Yet, for all the offensive additions, those defensive moves left some holes on the other side of the ball that needed filling.
Todd Bowles came in to replace Ray Horton as the defensive coordinator and he is expected to drastically alter the approach, scheme and philosophy of the unit. The talk of moving to a 4-3 front is enticing, while replacing William Gay with Antoine Cason can’t be a downgrade at the very least. Lorenzo Alexander and/or Alex Okafor could give Sam Acho a legitimate edge-rusher to share sacks with and Yeremiah Bell arrives in Arizona with a proven track record.

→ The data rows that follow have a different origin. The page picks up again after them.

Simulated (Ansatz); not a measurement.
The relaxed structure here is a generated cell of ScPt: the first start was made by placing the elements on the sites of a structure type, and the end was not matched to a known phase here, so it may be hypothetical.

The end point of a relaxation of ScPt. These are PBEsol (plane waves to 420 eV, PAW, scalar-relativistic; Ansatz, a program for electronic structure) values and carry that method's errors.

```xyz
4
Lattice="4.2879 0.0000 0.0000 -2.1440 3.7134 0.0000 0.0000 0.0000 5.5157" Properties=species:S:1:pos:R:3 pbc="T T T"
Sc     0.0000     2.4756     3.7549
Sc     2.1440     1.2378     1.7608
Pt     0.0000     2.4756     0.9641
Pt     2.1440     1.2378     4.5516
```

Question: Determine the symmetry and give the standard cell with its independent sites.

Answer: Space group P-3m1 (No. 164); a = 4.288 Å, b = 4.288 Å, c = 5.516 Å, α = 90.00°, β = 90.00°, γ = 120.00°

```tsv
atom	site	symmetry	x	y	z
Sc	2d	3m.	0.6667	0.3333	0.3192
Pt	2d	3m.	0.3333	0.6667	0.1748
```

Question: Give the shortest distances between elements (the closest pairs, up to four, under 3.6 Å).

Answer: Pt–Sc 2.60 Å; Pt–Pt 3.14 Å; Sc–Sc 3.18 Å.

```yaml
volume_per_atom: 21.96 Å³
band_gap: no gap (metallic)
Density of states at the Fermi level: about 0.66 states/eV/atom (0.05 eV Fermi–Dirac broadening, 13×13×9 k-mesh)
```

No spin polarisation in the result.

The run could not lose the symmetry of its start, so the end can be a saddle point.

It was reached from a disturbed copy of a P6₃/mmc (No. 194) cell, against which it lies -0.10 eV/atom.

None of those moves are really interesting in comparison to what the Cardinals have done to counter the moves made by their division rivals this off-season. Each of the 49ers, Rams and Seahawks dramatically upgraded their slot receiver positions this off-season with key additions in the draft and free agency.
Even though Michael Crabtree is going to miss much of the season because of a torn Achilles, Anquan Boldin won’t be forced to stay outside in the 49ers’ offense. Crabtree could be replaced by Mario Manningham, Kyle Williams or Quinton Patton, while Vernon Davis, AJ Jenkins and Boldin all offer the 49ers’ different skill-sets as slot receivers.
If Jenkins develops into what the 49ers thought they were getting when they selected him in the first round last year, they will have a dynamic receiving option who can loose defensive backs in the open-field or create space with his agility. A fully effective Jenkins on a linebacker or even a safety could spell disaster for the Cardinals on every single play. In comparison to Anquan Boldin, Jenkins is a nightmare to prepare for.
Much like teams used to balance speed and big backs when they were running the ball, the 49ers have a physical, intimidating presence who can play slot receiver and a quick, agile option to stretch the field horizontally. This tests the quality and versatility of the defense’s personnel groupings on every snap.
Of course, if Boldin and Jenkins fail to hurt the defense underneath, then Vernon Davis can move into the slot to test the explosion of whoever tries to defend the physical freak who is labelled as a tight end. Davis can do everything, but at least without Crabtree on the field, it will be easier for the defense to take him out of his comfort zone with different coverage looks and double teams.
While the Seahawks don’t have that versatility in their slot options, they do have depth and an abundance of talent. Doug Baldwin and Golden Tate were doing a better than average job before this off-season, but that didn’t stop Pete Carroll and John Schneider from pulling the trigger on acquiring Percy Harvin from then Minnesota Vikings. When fully healthy last year, Harvin was a consideration for MVP. On an offense with Adrian Peterson, it was a legitimate argument as to who was tougher to defend.
Harvin isn’t just a slot receiver, despite his perception from certain sections of the media. He is a chess piece who can move all around the field and do a myriad of things with or without the football. Defending him is never easy, even if you have a superstar nickelback to contain him with. Harvin requires a special gameplan, because he is not just the one style of player. he can beat you with his speed, quickness, strength or route-running.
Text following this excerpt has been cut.